Somewhat regularly, I try to read an author who has popular appeal and still interests me with his or her subject matter. Lately, I have been reading a book called Autumn (2017) by the Scandinavian writer Karl Ove Knausgaard. He has a large following of dedicated readers, and so as I read him, I’m always asking why. Why does he have such a great pull on them?

What I’ve noticed thus far, beyond his contemplative sincerity, is his ability to focus on the concrete. Here’s an example (warning: the punctuation is not conventional and appears to mark pauses in speech more than anything else):

For some reason or other, the fruits that grow in the Nordic countries are easily accessible, with only a thin skin that yields readily covering their flesh, this is true for pears and apples as well as for plums, all one needs to do is bite into them and gobble them down. While the fruits that grow further south, like oranges, mandarins, bananas, pomegranates, mangoes and passion fruit, are often covered with thick, inedible skins. Normally, in accordance with my other preferences in life, I prefer the latter, both because the notion that pleasure must be deserved through prior effort is so strong in me, and because I have always been drawn towards the hidden and the secret. To bit a piece of the peel from the top of an orange in order to work one’s thumb in between the peel and the flesh of the orange, and feel the bitter taste spurting into one’s mouth for a brief second, and then to loosen piece after piece, sometimes, if the peel is thin, in tiny scraps, other times, when the peel is thick and loosely connected to the flesh, in one long piece, also has a ritual aspect to it. It is almost as if one is in the temple colonnade and moving slowly towards the innermost room, but there the teeth pierce the thin, shiny membrane and the fruit juice runs into the mouth and fills it with sweetness (p. 9).

The second half of that passage, in particular, draws us into the experience. And that is precisely why the author has a pull on readers. He has a gift for drawing readers into a common tangible experience. There is a sense in which you do not merely read a passage like this one; you experience it. There is an old bit of writer’s wisdom that says, “It is better to show than tell.” Something similar applies here.

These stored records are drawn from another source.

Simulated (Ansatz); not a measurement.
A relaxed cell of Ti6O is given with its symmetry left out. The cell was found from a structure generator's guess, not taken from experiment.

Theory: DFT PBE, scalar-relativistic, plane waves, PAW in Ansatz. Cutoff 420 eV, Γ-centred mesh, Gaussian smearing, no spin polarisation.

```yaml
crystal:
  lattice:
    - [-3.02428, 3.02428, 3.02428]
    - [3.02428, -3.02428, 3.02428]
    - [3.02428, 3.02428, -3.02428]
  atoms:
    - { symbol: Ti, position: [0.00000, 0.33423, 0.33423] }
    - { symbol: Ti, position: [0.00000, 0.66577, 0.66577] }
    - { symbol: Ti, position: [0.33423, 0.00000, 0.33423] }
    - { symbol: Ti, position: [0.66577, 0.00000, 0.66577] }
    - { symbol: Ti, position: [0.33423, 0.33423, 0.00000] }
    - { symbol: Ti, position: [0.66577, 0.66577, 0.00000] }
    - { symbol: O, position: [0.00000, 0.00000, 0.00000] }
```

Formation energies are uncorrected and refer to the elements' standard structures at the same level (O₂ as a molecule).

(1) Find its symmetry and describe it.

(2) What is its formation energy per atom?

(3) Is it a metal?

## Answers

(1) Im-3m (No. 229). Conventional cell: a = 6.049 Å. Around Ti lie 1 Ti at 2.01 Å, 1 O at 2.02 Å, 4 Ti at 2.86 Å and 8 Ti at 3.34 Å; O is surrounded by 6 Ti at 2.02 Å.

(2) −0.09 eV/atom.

Writers have to find some way to affect their readers. Appealing directly to the senses is a powerful method, one that Ove Knausgaard seems to have mastered. In other essays, he blends this with his ability to convey pity, philosophical insights and speculations, drawing readers in by experience in order to deliver a conceptual claim. The claim is more readily received by us when we’re already sitting in a room with him, as it were, sharing his experience.

All writers need to be reminded of this now and then. You not only have the ability to think as your reader might think, but also to feel as your reader might feel. This is another way in which language—communion behavior (see the post “What Is Language? Communion Behavior”)—draws hearts and minds together for some end. As a writer, you must find a way to commune with your reader. For some authors, living with their readers in the concrete is a potent means of doing so.

 

Sources

Ove Knausgaard, Karl. Autumn. Translated by Ingvild Burkey. New York: Penguin, 2017.